Dr. Christopher Sheklian, the director of the Eastern Diocese’s Krikor and Clara Zohrab Information Center, participated in the first meeting of the Seminar on Orthodoxy and Human Rights, at Fordham University on March 20-22. Convened by Fordham’s Orthodox Christian Studies Center, the five-year project pairs scholars and journalists in a study of Orthodoxy and human rights around the world.

The seminar worked within a broad understanding of Orthodox Christianity, that includes not only Eastern Orthodox but also Oriental Orthodox traditions such as the Armenian Church. For this first meeting, participants came from the United States, Greece, and Russia. While they represented a wide range of disciplines, Dr. Sheklian was the only scholar in the group working in the field of Armenian Apostolic Christianity.

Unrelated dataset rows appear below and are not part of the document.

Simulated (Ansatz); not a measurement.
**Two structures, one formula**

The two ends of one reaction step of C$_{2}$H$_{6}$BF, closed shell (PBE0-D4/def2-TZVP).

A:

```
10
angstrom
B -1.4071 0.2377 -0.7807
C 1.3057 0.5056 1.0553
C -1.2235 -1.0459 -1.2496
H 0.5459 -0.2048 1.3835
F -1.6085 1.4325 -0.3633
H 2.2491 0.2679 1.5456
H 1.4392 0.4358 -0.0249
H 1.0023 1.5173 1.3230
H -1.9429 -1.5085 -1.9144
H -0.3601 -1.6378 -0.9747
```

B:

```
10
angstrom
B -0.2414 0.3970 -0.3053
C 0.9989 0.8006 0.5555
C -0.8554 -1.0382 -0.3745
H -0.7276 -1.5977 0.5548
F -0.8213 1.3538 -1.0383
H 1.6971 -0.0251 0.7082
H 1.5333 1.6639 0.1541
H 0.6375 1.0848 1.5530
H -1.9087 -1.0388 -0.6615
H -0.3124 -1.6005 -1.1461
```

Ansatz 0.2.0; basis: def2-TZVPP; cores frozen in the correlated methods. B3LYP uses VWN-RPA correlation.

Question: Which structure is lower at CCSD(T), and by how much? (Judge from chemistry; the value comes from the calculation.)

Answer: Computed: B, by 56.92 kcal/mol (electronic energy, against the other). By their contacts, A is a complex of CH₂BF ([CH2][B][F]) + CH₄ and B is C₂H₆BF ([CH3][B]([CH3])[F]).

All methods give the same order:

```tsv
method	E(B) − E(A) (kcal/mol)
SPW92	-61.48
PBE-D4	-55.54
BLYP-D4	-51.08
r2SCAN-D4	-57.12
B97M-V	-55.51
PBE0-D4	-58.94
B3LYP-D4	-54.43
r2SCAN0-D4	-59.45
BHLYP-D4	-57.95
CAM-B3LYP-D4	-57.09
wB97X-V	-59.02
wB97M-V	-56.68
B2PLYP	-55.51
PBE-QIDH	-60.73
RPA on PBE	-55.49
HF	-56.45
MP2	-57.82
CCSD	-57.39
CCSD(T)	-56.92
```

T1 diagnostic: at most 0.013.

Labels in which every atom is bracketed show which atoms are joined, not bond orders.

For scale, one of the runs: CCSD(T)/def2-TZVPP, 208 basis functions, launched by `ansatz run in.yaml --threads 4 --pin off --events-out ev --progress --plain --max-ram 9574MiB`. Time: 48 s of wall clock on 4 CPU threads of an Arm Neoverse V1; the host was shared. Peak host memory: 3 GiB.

The sessions included presentations on the Moscow Patriarchate’s promotion of alternative ideas of human rights at the United Nations, the status of the Coptic Church in Egypt and America, and a discussion with the noted legal historian Samuel Moyn.

Dr. Sheklian plans to use the support of the seminar to publish a book on the religious minority rights of Armenians in Turkey, and an article on how the Armenian Church’s Christological position might influence the idea of the human person integral to human rights.

The Seminar on Orthodoxy and Human Rights will meet again next year in March. The project is funded by the Henry Luce Foundation and the Leadership 100 Research Project.

Above: Diocesan Zohrab Center director Dr. Chris Sheklian with the directors of the Orthodox Christian Studies Center at Fordham University: Dr. George E. Demacopoulos (left) and Dr. Aristotle Papanikolaou (right).